With the recent attacks on Twitter late last week, the issue of protection and privacy has risen to the forefront. While only 250,000 users were affected by the recent security attacks - a drop in the ocean since the site has roughly 200 million active users - protecting your social media accounts is vital if you don't want them falling into the wrong hands.
However, simple measures like passwords are things that we don't put much thought into. How many of us have one or two general passwords that we use for all our accounts or the same four digit PIN for our phone and accounts? Just thinking about it only makes you realise how much trouble you would be in if this actually came to pass. It's always better to be safe than sorry so now's the perfect time to reconsider how you protect your accounts.
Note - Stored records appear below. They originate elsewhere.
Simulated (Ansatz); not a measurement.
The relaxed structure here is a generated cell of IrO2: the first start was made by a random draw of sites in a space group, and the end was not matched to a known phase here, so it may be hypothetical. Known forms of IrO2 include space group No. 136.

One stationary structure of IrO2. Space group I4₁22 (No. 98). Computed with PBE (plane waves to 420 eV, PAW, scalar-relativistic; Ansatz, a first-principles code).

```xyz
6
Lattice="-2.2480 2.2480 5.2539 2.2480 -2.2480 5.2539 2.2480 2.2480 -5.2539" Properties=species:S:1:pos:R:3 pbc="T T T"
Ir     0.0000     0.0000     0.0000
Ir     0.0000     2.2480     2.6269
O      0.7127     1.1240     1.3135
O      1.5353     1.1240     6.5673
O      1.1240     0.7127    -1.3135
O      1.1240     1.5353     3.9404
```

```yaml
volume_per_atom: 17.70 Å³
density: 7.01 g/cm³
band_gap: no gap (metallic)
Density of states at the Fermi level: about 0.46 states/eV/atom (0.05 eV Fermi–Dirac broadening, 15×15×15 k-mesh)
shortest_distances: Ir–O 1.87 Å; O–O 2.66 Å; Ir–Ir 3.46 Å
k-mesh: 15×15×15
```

By right, you should have a unique password for every site you've signed up to. However, the mind can only retain so many things so realistically, the more sites you're signed up to, the more likely you are going to rely on the same few passwords to access them. If you list out all the different social media sites, email addresses, e-commerce sites (Amazon, eBay, etc.) and apps that you've signed up to, chances are that unless you've been very selective, you've signed up to a large number of them.
We would guess that the average person has roughly 20+ accounts altogether, including redundant or inactive accounts. That's a lot of sites and a lot of ways for someone to access your account information if they discovered any of your passwords.
What you don't want to happen is a domino effect, where cracking one account means that you can access all of them. What you do want is enough variety so that if one account does get hacked, there are enough measures in place so that your other accounts are safe. Make sure that's the minimum you're aiming for when you're putting together an effective password.
All protection begins with the simple password, a staple of all our accounts. While most of us have a go-to password when we sign up for a new service, there are some ground rules to follow if you want to reduce the chances of someone accessing your profiles. It doesn't eliminate the threat entirely, but it will help lessen it considerably.
The Longer, The Better
Most sites require passwords to be six characters or more before they're accepted, but really the longer you can make it, the better. Longer passwords take more time to crack so think about ways to lengthen it by combining words or characters that you can remember.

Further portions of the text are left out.